Funding limitations are a reality all CISOs and their teams must contend with, but the cost of securing the enterprise is too often considered just on the basis of hard allocations—the tools, time, and resources needed. Intangibles and opportunity costs must be considered as well. Is the return on the investment of resources to build that next application feature greater than the costs of an inevitable breach and the reputation and brand harm it has created? These can be complex and challenging questions for any organization, but they are the types of questions that all companies should become more comfortable answering.
And they pale in comparison to the complexities and challenges of ever-expanding and complicated networks, sprawling outward with more and more consumer-level devices. The longer an organization delays, though, the more difficult the path forward could be.
The telltale sign of a need to focus on these areas is the recognition that you haven't already. Too many companies use a breach as an indicator—perhaps not understanding the substantial risks involved. If you are not already implementing secure coding practices, if you are not already looking for the presence of unauthorized IoT devices joining the network, you are already behind the curve. It's almost a certainty that you have devices and code that are easily compromised. The fact that you don't know for sure indicates how great the risk can be—and reveals how critical visibility, and the insights it provides, is to strategically managing and mitigating the intensifying levels of connectivity in the IoT era.
ABOUT THE CONTRIBUTOR
Brian Talbert – Director of Network and Connectivity Solutions, Alaska Airlines
Brian Talbert leads the Network and Security Engineering division of Alaska Airlines. Brian is responsible for the strategic direction and platform development that secures the infrastructure responsible for flying 33 million passengers per year to over 115 destinations. In the 20 years prior to Alaska Airlines, Brian worked for leading service providers and enterprises building solutions and organizations that drive information security technology.
CYBERSPACE: MAKING SOME SENSE OF IT ALL
Chris Inglis, Former NSA Deputy Director
Cyber. Few words enjoy more widespread use across languages and cultures. Used variously as a noun and an adjective, it conveys more meaning in five letters than the vast majority of its counterparts in any language. As a direct consequence of the varied uses of the term, many discussions involving cyber fail in the simplest goal of human communication, namely to ensure that the participants understand or mean the same things in their attempt to communicate.
To that end, this section lays out a foundation for understanding the essential elements of cyber as a literal place—hereafter referred to as cyberspace. Of note, the term cyberspace includes, but is not limited to, the sum of hardware, software, and interconnections that are collectively referred to as the Internet.

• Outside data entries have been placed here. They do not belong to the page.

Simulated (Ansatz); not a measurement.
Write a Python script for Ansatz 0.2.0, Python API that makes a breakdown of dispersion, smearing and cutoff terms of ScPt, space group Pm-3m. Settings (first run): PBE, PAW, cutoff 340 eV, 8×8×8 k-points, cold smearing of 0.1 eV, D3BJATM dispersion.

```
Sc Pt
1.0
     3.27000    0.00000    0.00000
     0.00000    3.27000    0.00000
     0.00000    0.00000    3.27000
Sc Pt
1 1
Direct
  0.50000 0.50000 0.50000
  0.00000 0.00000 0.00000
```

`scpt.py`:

One of the most important things that the curiosity-minded pioneers of the Scientific Revolution did was to intellectually (and sometimes literally) peel apart a common thing—a leaf, a parasite, a hillside—to better understand what it was made of and how its parts were connected, trying to understand how each layer worked and helped govern the whole.
THE CASE FOR CYBERSPACE AS A DOMAIN
Various writers have argued that cyberspace is not a domain, since it is man-made and therefore lacking in the enduring and unchanging properties inherent in domains resulting from immutable laws of nature, time, and space. The case for cyberspace as a domain is found in the simple fact that, on the whole, it has unique properties that can be understood, or purposely altered, only by studying cyber as a thing in its own right. It is a center point that is the result of integrating diverse technologies and human actions, while it also serves as a resource enabling widespread collaboration and integration.
TEASING OUT THE CONSTITUENT PARTS OF CYBERSPACE
Mention the term cyberspace in any otherwise polite conversation and the mind's eye of the listener immediately conjures up a jumbled mess of technology, wires, people, and communications racing across time and space or stored in vast arrays of storage devices. The resulting rat's nest of technology, people, and procedures then offers such a complicated and undistinguished landscape that, within the context of the conversation, further use of the word cyber could mean anything, and often does. It is important, then, to tease out the constituent parts of cyberspace to describe their characteristics, their contribution to the overall effect, and their relationship to each other. This, in turn, will yield a taxonomy or roadmap that allows focused discussions about discrete aspects of cyberspace that can be considered in the context of the whole.
This section attempts to describe, in context, discrete facets of cyberspace along the following lines: Physical geography, communications pathways, controlling logic and storage, devices, and people. It's important to note that cyberspace is not actually built this way, any more than a human being grows from embryo to adult according to the taxonomy laid out in Gray's Anatomy. But the understanding of the unique characteristics of cyberspace and how it is likely to operate under various scenarios is the goal here, not a description of how to build it anew.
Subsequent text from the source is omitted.